Day 4 of our 40 Days of Mercy Fast

‘I Myself am fighting for them!’ (1516)

Two streams of mercy converge in our God: His masculine, steadfast love which keeps covenant with us (hesed), and the deeply felt and tenderly expressed love that issues from His depths, as from the womb of a mother (rachamim). Truly we have a merciful Father whose love surpasses that of the most devoted parents!

And like good parents, our Father expresses His mercy by battling for our best; He wars for our well-being. Knit in the womb of His best intentions for us, and empowered by the very force that gave form to all creation, we are the blessed subjects of the God who fights for the dignity of His children.

Moses declared to the embattled Israelites: ‘Don’t be afraid of the enemy; the Lord Your God will fight for you. He fought for you in Egypt, He fought for you in the desert. Remember how He carried you, like a father carries a child, all the way until now…’ (Deut. 1: 29-31) Here we catch a glimpse of the God, both tender and strong (PS 62: 11, 12), who carries us in one arm, and wields the sword against our enemies in the other!

Our Father is essentially ‘salient’, a psychological term referring to the parent whose care is a fusion of tenderness that earns the child’s trust, and authority that commands its respect.

Good parents are wise to aspire to such ‘salience’: Annette and I have certainly tried. I marvel at her bond with the kids; in the course of casual conversation with them, she imparts wisdom and grace to them seamlessly. My strength tends to be in seeing and reminding them of their best qualities and the goals they have established to develop those qualities. When they have stalled on the way or gotten sidetracked, I fight for them mercifully by reminding them of who they are.

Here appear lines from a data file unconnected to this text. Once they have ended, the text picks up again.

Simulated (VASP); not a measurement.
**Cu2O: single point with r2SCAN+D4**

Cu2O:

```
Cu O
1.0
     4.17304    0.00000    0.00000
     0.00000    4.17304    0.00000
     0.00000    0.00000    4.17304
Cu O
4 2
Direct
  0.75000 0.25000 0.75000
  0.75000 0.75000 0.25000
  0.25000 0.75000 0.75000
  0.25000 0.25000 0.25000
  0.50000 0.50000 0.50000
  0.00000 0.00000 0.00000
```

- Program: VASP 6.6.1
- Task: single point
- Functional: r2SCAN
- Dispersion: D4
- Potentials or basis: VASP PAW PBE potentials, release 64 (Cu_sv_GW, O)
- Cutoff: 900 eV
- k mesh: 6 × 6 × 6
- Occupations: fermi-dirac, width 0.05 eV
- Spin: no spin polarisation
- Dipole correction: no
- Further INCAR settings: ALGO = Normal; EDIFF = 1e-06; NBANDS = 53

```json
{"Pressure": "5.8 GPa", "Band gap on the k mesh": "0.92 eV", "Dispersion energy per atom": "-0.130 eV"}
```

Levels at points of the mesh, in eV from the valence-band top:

And whose they are. Annette and I try hard to not contradict the essence of their fighting Father. But our efforts are only a pale and imperfect glimpse of the One who loves them wholly. In that way, we seek as parents to model authentic reliance upon Himself, in the hope that their hope may expand heaven-ward.

Stalled and stubborn children grant parents myriad chances to trust the Father who fights for them. I recall one child who got into legal trouble and was to be sentenced in court. Crowded and shoved about by a throng of anxious, harassed lawbreakers like us, my son and I lost each other in the crowd.

We sat on either ends of the courtroom. From my view, he looked like a frightened orphan. I realized then that he was an adult, and that I no longer could determine his punishment, or his liberty. He did, other forces did, God especially did. That day in court, I released him to the fighting Father. I prayed for Divine Mercy as my son walked alone to the judge for sentencing.

‘I do not understand how it is possible not to trust Him who can do all things. With Him everything; without Him, nothing. He is Lord. He will not allow those who place their trust in Him to be put to shame.’ (358)

‘Father, we trust You as the One who fights for our dignity and for the dignity of all. You meet us in the desert and carry us; You know our enemies and You battle them. Show us how You fight for us, tenderly and courageously. Train us to fight in mercy for those we love. May we not be so proud as to shame ourselves for not saving them. You alone can do this. Show us how to do our part, that all might be rescued from the grip of evil and set free unto Your best for their lives.’